This will be a bit of a teaser post, since I only had a few hours in Taiwan on Saturday, but more is coming.
Saturday I unwittingly boarded the Hello Kitty flight between Tokyo and Taipei. HK was everywhere — the plane was painted with HK and her friends (prior to this weekend, I hadn’t realized she had friends), HK pillows, HK headrests, HK soap in the bathrooms, my HK lunch complete with HK utensils, HK fish cake, HK ice cream and so on and so on (see photo), I stole a HK barf bag and some HK bags of nuts, and they even had HK toilet paper. The entire inside of the plane was pink. It was pretty terrifying.
I landed in the airport that’s a ways outside Taipei proper and caught a cab into the city. I was a little worried because I had planned to have Jen with me (who speaks some mandarin) and who had done most of the planning for this trip — and I was still not sure that I had things like getting money covered. But fortunately everything went smoothly. The cab driver did a lot of belching in the car and driving like a maniac. Other than that my first impressions of Taiwan was that they like to put little domes on top of their apartment buildings. But I arrived safely at our friends’ place to fresh baked cookies and a cool glass of water (have I not yet mentioned the weather? Imagine living in someone’s mouth… about the same. Unbelievably hot and muggy.)
That evening we went out to a night market to meander and get food. Night markets are areas where vendors line the streets (and the illegal ones set up mobile camps in the center) which are packed with people strolling and buying clothes, jewelry, electronics, trinkets, food, and just about anything else you can imagine. I briefly contemplated buying jen a pair of fuzzy flipflops, each in the shape of half a lady bug. Instead, we picked up some pork buns and some tropical juices and continued to explore.
There was a temple on one of the streets where a lot of people were sitting on the steps eating out of paper sleeves and slurping tapioca pearls from their drinks while others lit incense and went into the temple to pray. The temples have “gone digital” in that there’s a big light-board across the front advertising something in Chinese. But otherwise they’re traditional-looking and exceptionally ornate (just wait till the Day 2 post!)
But the real food action (beyond just the snacks) happens down in the basement of a market-building, where stalls fry, grill, and boil all kinds of food. There were places that did seafood on sticks, places that had stacks of crabs, flat-top grills sauteeing greens and pork, massive pots of soups, and signs everywhere with rice and noodle dishes. It’s packed and hectic, and everybody stares — I’m used to being the enormous gaijin, but in Japan people don’t stare very much, or they try to be subtle about doing so. In Taipei they really have no compunctions about boldly staring at you. Later on I discovered that just smiling at them brings out the friendly, smiling side of the Taiwanese, but the staring is a bit intimidating at first, particularly in the bustling crowds.

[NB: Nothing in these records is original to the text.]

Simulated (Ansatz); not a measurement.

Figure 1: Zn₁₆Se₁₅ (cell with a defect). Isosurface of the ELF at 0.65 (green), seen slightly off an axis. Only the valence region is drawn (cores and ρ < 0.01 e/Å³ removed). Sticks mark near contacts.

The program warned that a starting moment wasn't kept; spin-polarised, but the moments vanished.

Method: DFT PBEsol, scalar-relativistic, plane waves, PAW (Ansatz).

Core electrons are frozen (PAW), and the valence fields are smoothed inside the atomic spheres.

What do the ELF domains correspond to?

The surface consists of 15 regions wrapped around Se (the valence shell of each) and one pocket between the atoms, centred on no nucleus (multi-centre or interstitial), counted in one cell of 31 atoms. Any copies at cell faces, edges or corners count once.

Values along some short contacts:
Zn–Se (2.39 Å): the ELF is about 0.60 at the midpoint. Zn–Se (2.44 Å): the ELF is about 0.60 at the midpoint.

We settled on a counter that wraps around a flat-top grill where a couple fellows were whipping up a variety of dishes. They put them on foil around the edge of the grill and then you grab what you want and it stays warm (not that the ambient temperature really allows for much cooling!) We got scallops, oysters, spinach, rice, soup, and these amazing crabs. When I’ve had crabs before it’s always frustrating to pull the meat out of them, and there’s never very much in the end. I don’t know what happened to the internal organs of these crabs, but they were so meaty, tender, and delicious all through the center. Picking a crab with chopsticks is not as difficult as it sounds, either. Although we did eventually just decide to pick the things up and sortof suck the meat out. At any rate — amazing. And in the end it’s like $4 for dinner.
After dinner we got more tropical fruit drinks and continued exploring. I went for some plum contraption that was too sweet and appeared to have jam in the bottom. Overall though, the night market was a blast, and was a fantastic introduction to Taiwan!